Cloudera is opening its Impala open source real-time query project to public beta and adding its second subscription offering---Cloudera Enterprise RTQ---in a bid to speed up Hadoop data crunching.
In an interview, Cloudera CEO Mike Olson outlined the company's plans. Hadoop started as a batch system in many respects, but it hasn't been strong enough for real-time data queries. As a result, companies had been moving information into relational databases just to have more instantaneous discovery.
Cloudera's Impala project is designed to offer the company's similar frame work, but execute quires much faster. Impala is open sourced under an Apache license and has been in private beta since May, said Olson.
"Hadoop just hasn't been fast enough," said Olson, who added that its first uses revolved around batch analysis. "Hadoop has taken a beating for being complex to program and batch mode in operation. Batch is an accident of those first workloads."
Cloudera's message is that enterprises can keep their existing data warehouses for what they are good for: Operational analysis, business analytics and reporting. Big data workloads can be handled much more cheaply by storing information in a speedier Hadoop framework. Impala operates like Hive, another piece of big data plumbing that connects to Hadoop, but runs faster.
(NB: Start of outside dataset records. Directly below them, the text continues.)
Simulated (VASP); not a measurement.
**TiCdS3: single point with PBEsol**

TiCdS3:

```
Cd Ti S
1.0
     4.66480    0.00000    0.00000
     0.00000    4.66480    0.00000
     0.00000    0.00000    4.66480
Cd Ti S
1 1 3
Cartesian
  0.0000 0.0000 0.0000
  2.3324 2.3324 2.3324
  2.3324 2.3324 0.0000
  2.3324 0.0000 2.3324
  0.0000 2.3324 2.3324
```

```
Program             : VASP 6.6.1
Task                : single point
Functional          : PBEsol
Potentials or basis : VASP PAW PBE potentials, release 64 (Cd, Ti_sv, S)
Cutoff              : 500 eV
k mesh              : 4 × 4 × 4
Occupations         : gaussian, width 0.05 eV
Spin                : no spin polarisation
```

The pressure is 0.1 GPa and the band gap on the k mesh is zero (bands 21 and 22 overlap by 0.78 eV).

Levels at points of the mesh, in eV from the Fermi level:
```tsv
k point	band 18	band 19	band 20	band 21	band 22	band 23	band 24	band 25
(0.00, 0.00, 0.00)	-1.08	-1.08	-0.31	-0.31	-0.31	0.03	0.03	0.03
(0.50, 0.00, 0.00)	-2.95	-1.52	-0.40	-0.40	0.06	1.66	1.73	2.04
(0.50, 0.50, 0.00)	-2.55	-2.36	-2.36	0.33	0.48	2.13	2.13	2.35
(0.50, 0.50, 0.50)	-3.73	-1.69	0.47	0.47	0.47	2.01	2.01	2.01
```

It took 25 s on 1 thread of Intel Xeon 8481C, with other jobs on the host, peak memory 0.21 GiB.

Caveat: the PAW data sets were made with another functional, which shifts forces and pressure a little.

"The aim is to get data at the speed of thought with an analyst in front of the user interface," said Olson. Cloudera is hoping that Hadoop becomes the data repository that sits in the middle of the data warehouse. He also added that some customers are going to Hadoop with their data and cutting tape backups.
If successful, Impala will allow Cloudera to move up the analytics stack. Today, Cloudera has a bevy of enterprise partnerships with the likes of IBM, Wipro, Accenture, Cisco, Dell, HP and Oracle, but most customers are in pilot stages. "I'm highly confident in the opportunities for 2013," said Olson. "Impala increases that opportunity."